Posted: Mon Nov 13, 2006 7:24 am
by nchogberg
See "filing floatplan" in the pub.
Sat. night in Key Largo I decided to fill the ballast so perhaps the boat wouldn't be so tender while we were sleeping. Started cooking dinner and forgot about it. Crew was the wife our two 9yo boys a friend and myself. Well the friend and I went up on the bow to check out the stars.
The wife starts yelling "we're taking on water!". I run down to see water coming in from the bilge through the hole under the stairs.
I start pulling up the board in the v-berth and immediately know what happend. With our weight up front and and both plugs open the water was merrily coming up over the dam and into the bilge.
We got the bilge pump and cleaned it up no harm no foul.

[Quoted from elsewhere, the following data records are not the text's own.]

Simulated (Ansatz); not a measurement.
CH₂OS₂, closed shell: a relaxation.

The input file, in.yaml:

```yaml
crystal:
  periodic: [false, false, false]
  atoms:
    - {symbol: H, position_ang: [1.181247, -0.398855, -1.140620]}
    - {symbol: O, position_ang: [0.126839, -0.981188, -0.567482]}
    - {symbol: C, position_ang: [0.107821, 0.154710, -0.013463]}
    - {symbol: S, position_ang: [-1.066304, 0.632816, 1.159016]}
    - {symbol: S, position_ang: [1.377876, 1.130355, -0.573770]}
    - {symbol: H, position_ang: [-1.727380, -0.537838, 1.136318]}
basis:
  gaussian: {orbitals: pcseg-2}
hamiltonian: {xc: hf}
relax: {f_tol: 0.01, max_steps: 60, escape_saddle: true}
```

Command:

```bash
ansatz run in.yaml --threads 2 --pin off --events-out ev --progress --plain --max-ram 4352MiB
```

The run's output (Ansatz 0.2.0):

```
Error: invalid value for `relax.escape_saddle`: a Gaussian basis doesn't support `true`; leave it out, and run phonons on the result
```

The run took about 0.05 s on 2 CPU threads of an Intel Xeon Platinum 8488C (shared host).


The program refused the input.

Question. Whats the best way to get all the water out while on the trailer?
With the bow low and get the water from up front or bow high and get it from the back?
thanx...
Hawg
Posted: Mon Nov 13, 2006 9:03 am
by ssichler
According to my dealer a ShopVac.
Posted: Mon Nov 13, 2006 9:37 am
by K9Kampers
When I am faced with the same task, I just keep the boat level & bail / sponge out the bilge from under the galley and under the dinette aft seat. To get the very last bit of water, I'll lay a towel & sponges in the bilge then crank the bow down and wait a while, then crank the bow up and wait. Any water running down the slope absorbs into the towel. Working mid-ship gives the easiest access. Like ssichler says, try a shop vac.
Posted: Mon Nov 13, 2006 11:12 am
by beene
ballast flooding
Posted: Mon Nov 13, 2006 4:51 pm
by John McDonough
A few years back there was a thread which suggested removing the ballast plug under the V-berth and installing a fitting, and hose which is routed to the anchor locker drain. Of course there is a shut off valve in this line. You let the tank fill, put motor in rerverse, soon the water will fill the ballast tank and you should see a stream of water shooting out of the anchor tank drain hole. This way you know the tank is totally full and and then you just turn the valve to closed position. If knooberg had this mod, forgeting to close the valve would not lead to a bildge flood. I was just sinking, this will be my next boat project??.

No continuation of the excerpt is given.